Steve Fan, Linda Yu, Deborah Beyer and Scott Beyer
This paper jointly examines how firm size and idiosyncratic risk impact momentum returns.
Abstract
Purpose
This paper jointly examines how firm size and idiosyncratic risk impact momentum returns.
Design/methodology/approach
Using regression analysis, the authors investigate how firm size and idiosyncratic risk impact price momentum. The authors review firm price data in 25 country markets in the Thomson Financial Datastream database from 1979 to 2009.
Findings
This study’s findings suggest price momentum is more significant among stocks with smaller size and higher idiosyncratic risk. The authors find that winner and loser portfolios have significantly smaller size and higher idiosyncratic risk than portfolios in the middle quintiles.

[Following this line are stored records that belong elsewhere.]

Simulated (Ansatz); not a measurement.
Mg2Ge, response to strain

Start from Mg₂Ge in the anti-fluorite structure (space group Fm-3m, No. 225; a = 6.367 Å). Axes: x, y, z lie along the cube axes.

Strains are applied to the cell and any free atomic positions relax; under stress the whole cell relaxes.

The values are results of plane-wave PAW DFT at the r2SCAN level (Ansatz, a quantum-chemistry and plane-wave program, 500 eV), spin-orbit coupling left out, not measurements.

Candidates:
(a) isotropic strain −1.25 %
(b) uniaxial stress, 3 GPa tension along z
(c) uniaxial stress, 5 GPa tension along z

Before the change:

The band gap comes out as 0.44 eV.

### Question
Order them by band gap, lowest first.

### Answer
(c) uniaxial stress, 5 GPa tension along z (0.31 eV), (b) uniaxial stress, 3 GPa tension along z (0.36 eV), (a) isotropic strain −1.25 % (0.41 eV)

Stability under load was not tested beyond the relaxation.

Research limitations/implications
This study’s results are consistent with the notion that firm size matters in price momentum and mispricing is greatest for small firms because of the greater risk potential to arbitrageurs. In addition, this finding that firms with higher idiosyncratic risk have greater price momentum supports the idea that investors underreact to firm-specific information.
Practical implications
This work finds evidence that investors underreact to firm-specific information. As such, these findings are of particular interest for investors looking to exploit opportunities for abnormal returns through price momentum trading.
Originality/value
This paper jointly examines the effects of firm size and idiosyncratic risk on momentum returns. This investigation considers these effects in the global markets. This work adds to the research base by illustrating that both winner and loser portfolios have significantly smaller size and higher idiosyncratic risk than portfolios in the middle quintiles. Also unique to this study, the authors capture the time-variation of expected IdioRisk and the asymmetric effects of volatility by using an exponential general autoregressive conditional heteroskedastic (EGARCH) model to calculate conditional idiosyncratic risk.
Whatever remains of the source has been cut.